Over the past 10 decades, the only three good starters the Sox have developed are Lester, Buchholz and sort of Justin Masterson. It’s a big-time organizational weakness.

Andropov4

I think Chicago has a better front four, for starters. Sale and Quintana are both great, Shields is looking up lately (though I have little confidence he’ll keep these results up), and Rodon is pretty acceptable. Detroit maybe. The Rangers and Rays are pretty close, especially if Archer returns to being good. The Red Sox don’t exactly have a super rotation. They have an ace, two guys who are fairly likely to regress pretty heavily in Wright (who has already looked pretty vulnerable for about a month now) and Pomeranz, and Rick Porcello as their top four. I’m not really convinced this a particularly good group of pitchers.

Ben Carsley

I am a little more optimistic about this group but largely agree with the sentiment that they’re more likely to get regress than get better. Especially Wright.

This is going to be a pretty simple call for John Coppolella: bring an MLB-ready big bat or don’t ask for Teheran.

There’s almost literally no room in the farm system for more prospect (or project) pitching and Devers is simply too far away… Kevin Maitan would be right on his heels soon enough. Dubon would not be of interest; Rodriguez and Owens have no fit in Atlanta… or much in value right now, frankly.

Sorry, but there’s literally nothing in that offer that would excite Coppy at all.

Ben Carsley

I think I mentioned plenty of times that it’s possible the Braves wouldn’t have interest if it doesn’t start with Benintendi or Moncada. But if no one is sending them that MLB-ready bat, I believe the package above should at least get them thinking.

Your opinion is just as valid as mine here, of course, but I did run the offer by a few non-Red Sox writers I trust to make sure I wasn’t crazy low-balling the Braves. The general feedback I got was that it wasn’t a slam-dunk package, but it’s also not one that would lead Coppolella to hang up in anger.

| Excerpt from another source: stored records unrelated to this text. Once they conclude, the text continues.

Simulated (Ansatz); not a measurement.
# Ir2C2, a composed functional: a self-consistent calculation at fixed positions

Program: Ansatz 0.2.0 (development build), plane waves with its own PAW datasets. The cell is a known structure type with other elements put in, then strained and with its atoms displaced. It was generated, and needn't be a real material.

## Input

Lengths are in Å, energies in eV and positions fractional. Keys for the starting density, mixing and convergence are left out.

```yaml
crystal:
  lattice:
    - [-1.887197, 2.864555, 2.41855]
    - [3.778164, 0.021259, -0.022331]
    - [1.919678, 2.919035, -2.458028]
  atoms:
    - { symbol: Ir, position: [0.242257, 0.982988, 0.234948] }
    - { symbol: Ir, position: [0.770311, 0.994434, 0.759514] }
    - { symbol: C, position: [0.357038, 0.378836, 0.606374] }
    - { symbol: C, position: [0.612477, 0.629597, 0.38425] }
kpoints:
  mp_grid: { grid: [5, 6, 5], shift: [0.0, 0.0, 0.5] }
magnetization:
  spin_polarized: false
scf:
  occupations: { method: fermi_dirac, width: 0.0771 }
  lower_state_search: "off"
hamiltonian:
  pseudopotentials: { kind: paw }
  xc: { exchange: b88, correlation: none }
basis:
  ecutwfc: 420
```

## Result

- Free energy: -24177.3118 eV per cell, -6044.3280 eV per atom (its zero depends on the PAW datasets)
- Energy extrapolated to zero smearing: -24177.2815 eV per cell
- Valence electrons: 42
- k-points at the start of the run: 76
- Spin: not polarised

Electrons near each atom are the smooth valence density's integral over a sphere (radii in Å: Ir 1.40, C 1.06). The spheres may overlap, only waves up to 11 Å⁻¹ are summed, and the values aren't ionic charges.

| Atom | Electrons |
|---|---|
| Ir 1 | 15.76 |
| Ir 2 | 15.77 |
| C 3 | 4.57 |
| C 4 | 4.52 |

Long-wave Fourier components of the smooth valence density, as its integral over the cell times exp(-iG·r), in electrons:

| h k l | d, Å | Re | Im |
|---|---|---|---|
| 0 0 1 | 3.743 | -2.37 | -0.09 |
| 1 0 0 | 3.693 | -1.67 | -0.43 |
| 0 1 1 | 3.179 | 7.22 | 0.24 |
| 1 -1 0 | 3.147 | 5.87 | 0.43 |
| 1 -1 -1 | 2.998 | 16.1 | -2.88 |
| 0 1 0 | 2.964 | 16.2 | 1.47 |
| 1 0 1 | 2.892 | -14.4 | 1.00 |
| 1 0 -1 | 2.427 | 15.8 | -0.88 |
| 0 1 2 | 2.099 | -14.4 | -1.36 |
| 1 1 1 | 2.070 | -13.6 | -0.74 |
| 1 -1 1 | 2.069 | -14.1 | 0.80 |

Actually, you didn’t mention that… you went out of your way to find a way to find equivalent value without including either of Moncada or Benintendi, which implies that the Braves would consider an alternate package. I understand that thought from the Red Sox perspective, for I would do the same.

However, my point is simply this: the Braves’ needs include none of those lesser names. None of them. If Boston doesn’t offer one – equivalent value or not – then there will be no deal, for it does nothing to improve their current situation.

Ben Carsley

Actually, I did mention it:

“If the Braves insist on one of those two to start the package — a demand they’d be well within their right to make — I have no problem with the Red Sox holding serve and looking for a cheaper upgrade or praying E-Rod turns it around. ”

As for the assertion that a rebuilding team couldn’t use a top-20 prospect, two young starters and another lottery ticket, we’ll have to agree to disagree.

As I said before, it’s fine to think the Braves wouldn’t make a deal if it doesn’t start with Moncada or Benintendi. And I’m sure that’s what they’d ask for at first. But saying “there’s no way they’d do this” is just your opinion against mine.

We will agree as such… but “plenty of times?”

Eric M. Van

I wouldn’t trade Eduardo Rodriguez even up for Julio Teheran. I might even balk at that if their contract situations were identical. Do I have time to explain why? No. (I’ve talked about E-Rod’s upside at SoxProspect.com for a long while now.) But if a professional sabermetrician can hold that opinion, then this is prima facie a lousy suggestion. A well-thought out trade does not involve bundling player X plus other talent for player Y when there is any significant possibility that player X is better. You have to look very hard at both of them, and before you pull the trigger, you have to be convinced that the overlap in their projections has been reduced to the point where it is extremely likely that you are getting an upgrade. We’re just a year removed from Rodriguez actually being better than Teheran, and there are multiple reasons to think that he will soon be again, and remain that way.

Ben Carsley

Are you related to Eduardo Rodriguez? … Are you Eduardo Rodriguez?

hector

I need you to remeber that we are without one important piece in our team for the future… PABLO SANDOVAL!!!!